New law will force insurers to give discounts to homeowners under certain circumstances
NEW ORLEANS (WVUE) - As Tropical Storm Arlene churns in the Gulf of Mexico, a state lawmaker is happy his legislation which aims to help property owners, has been signed into law by Governor John Bel Edwards.
Rep. Matthew Willard, a Democrat from New Orleans, sponsored House Bill 294, which became Act 1 when Edwards signed it into law recently after it won full legislative approval.
It requires insurance companies to give discounts to homeowners who harden their roofs. Roofs can be early casualties of storms and hurricanes.
“We passed a bill last year to create the Louisiana fortify roof program. What we discovered is that in that statute it was permissive for insurance companies to grant a premium reduction, meaning that homeowners would only receive a premium reduction if their company wanted to grant that. I didn’t like taking a chance on that,” said Willard.
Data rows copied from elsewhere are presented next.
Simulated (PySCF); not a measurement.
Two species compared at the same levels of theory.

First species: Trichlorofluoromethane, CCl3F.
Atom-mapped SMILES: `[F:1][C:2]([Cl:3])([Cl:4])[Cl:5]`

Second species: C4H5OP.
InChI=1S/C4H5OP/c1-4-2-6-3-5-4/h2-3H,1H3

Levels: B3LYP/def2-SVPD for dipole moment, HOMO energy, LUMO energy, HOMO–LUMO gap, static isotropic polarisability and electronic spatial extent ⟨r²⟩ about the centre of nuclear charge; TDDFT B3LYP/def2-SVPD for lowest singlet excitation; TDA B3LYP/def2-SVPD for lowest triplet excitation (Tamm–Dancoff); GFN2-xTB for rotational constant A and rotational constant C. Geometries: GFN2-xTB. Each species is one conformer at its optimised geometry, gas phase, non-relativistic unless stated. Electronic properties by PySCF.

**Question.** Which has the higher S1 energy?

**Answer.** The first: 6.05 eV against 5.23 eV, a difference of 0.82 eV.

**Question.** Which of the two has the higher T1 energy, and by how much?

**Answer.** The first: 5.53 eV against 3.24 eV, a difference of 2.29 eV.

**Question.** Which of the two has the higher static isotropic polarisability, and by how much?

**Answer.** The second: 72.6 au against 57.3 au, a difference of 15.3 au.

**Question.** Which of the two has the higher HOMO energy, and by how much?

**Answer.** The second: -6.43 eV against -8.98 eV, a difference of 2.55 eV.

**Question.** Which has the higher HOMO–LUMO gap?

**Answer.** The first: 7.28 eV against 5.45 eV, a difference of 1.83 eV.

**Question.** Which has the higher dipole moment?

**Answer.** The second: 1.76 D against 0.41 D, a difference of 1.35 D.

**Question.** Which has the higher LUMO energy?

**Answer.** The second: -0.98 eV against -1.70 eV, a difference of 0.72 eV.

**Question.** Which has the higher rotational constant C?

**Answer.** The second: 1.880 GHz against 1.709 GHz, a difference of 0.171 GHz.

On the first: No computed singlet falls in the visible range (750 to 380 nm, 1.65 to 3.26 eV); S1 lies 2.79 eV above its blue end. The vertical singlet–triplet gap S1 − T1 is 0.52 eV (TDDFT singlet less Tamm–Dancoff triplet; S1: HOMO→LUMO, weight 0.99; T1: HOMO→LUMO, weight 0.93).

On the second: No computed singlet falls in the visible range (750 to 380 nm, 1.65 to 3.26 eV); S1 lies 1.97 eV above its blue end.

State lawmakers are still working to finalize the funding for grants under the program that would give grants to homeowners to strengthen their roofs.
But Willard says the new law he sponsored stands on its own, in terms of requiring insurers to give discounts to homeowners--whether they foot the bill themselves or ultimately get state money to do the work. “So, if a homeowner decides to hire a contractor and build a fortified roof they’re now eligible starting on August 1 for a premium reduction. The fortified roof incentive program will award grants to homeowners with a homestead exemption up to $10,000,” he said.
And he says discounts have been sizeable in some other states that have incentive programs similar to the one Louisiana adopted.
“So, what we’ve seen in other states is possibly up to a 30% reduction on the wind portion of a homeowner’s insurance policy,” said Willard.
The state House of Representatives passed a budget for the new fiscal year containing funds for homeowners’ grants.
Senate President Page Cortez went before the House Appropriations Committee on Friday (June 2) to talk about the budget and the Louisiana Fortify Homes Program, which is the official name. “$10 million is a great start,” he said.
But some in state government think more money should be allocated to the program and there is a chance that could happen because the senate has not passed its version of the budget.
The Senate joins Gov. Edwards in wanting the House to agree to lift the state’s spending limit because there are huge surpluses. Not doing so could impact the roof program.
“If you don’t have the ability to expend it you’re putting it in a fund and saying, come get it and when they get there you say, sorry we can’t give it out because we have this thing called the expenditure limit but we didn’t want to raise, so we can’t give you the money,” said Cortez.
Rep. Bill Wheat is a Republican from Pontchatoula.
“I think we’ve put in a lot of hard work to get some good programs on the books and having the ability is certainly something that we have to keep in mind how we make decisions over the next week or so,” he said.
“We can’t go in and say we’re going to fund the fortify roof incentive program without also passing the budget, so I want everybody to be aware of that. It’s in the conversation with everything else that’s contained in the budget, as well as the supplemental appropriations bill,” he said.
Since Hurricane Ida many homeowners have seen significant increases in their insurance premiums and state lawmakers are looking for ways to attract more insurers and bring down rates.
“If we can fund the incentive program that means the state will start putting money into the hands of property owners with homestead exemptions to build to the fortified roof designation,” said Willard. “Another reason my bill is so important is because if the state is going to make this investment we need to make sure that the homeowners are receiving some type of benefit.”
By law, the legislative session must end by June 8 and the new budget year begins July 1.